Complying with IRS rules takes a lot of time and money.
How much money?
- $409 billion per year, or $1266 per man, woman, and child
How much time?
- 8.9 billion man-hours per year, equivalent to 160 million people (the entire US labor force) working for a week
https://taxfoundation.org/compliance...s-regulations/
This is pure waste; it yields nothing but a lower standard of living.
So, how can compliance costs be reduced? First, lowering rates won't help. Rates should be lowered, of course, but for other reasons. Compliance costs are high because the code is complex; lowering rates doesn't make it less complex. Second, reducing the number of brackets (e.g. to one, with a flat tax) won't help; the accountants aren't spending 8.9 billion hours per year because they can't figure out which bracket to use. Third, even eliminating deductions and credits won't help all that much. The fundamental reason that the federal tax code is so complex is that it's focused on taxing income, which is inherently difficult to define, esp. for businesses.

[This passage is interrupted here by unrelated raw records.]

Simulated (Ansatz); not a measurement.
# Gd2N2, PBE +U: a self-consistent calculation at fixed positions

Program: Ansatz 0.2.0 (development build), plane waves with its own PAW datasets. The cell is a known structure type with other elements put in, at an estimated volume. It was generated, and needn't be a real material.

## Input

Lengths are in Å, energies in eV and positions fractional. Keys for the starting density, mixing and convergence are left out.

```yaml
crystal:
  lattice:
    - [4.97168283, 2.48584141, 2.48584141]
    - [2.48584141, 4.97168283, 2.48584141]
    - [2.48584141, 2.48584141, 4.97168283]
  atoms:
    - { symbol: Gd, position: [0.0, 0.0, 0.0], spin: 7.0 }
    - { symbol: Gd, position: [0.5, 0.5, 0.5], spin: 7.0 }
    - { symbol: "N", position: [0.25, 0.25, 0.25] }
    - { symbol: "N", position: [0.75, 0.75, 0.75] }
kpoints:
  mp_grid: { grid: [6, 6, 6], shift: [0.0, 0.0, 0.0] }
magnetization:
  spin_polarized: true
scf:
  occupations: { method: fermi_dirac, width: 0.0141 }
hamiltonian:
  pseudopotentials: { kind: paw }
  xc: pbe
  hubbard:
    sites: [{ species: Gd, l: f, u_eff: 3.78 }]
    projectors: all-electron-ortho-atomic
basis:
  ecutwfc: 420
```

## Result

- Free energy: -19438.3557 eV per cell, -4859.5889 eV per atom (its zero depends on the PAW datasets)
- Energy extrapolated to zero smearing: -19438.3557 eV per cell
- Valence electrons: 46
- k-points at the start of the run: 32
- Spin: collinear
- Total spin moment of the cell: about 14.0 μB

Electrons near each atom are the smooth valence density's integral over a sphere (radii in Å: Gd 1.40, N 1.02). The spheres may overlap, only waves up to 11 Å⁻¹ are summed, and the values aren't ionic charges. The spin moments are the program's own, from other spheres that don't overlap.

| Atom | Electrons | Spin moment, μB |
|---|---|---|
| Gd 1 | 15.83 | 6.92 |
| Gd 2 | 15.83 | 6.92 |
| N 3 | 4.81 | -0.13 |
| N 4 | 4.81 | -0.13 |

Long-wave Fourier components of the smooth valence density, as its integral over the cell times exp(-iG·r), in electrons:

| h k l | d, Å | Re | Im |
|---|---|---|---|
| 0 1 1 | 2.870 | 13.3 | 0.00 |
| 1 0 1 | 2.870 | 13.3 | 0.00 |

If you want a simpler code, with lower compliance costs, you need to tax something other than income. I propose real estate. Calculating tax liability would be dead simple; compliance costs would drop to virtually nothing. What would the tax rate have to be? The total value of real estate in the US is around $30 trillion. Supposing the government's spending what it currently spends, the average real estate tax would have to be around 13%. Or, the tax could be graduated, based on property values. I don't have the data to do this, but it would be possible to set real estate tax brackets so that everyone ended up paying approximately the same tax they're paying now. In other words, nothing would change, except we'd save that $409 billion and 8,900,000,000 hours wasted on tax compliance. Finally, instead of relying on government assessments (as with local property taxes), people could be given the option to self-asses. But wouldn't people abuse this and value everything at $1? Yes, which is why they'd be required to sell their property at whatever price they self-assessed, should anyone offer that amount. Businesses especially would take advantage of this option, as their properties have no sentimental value to them.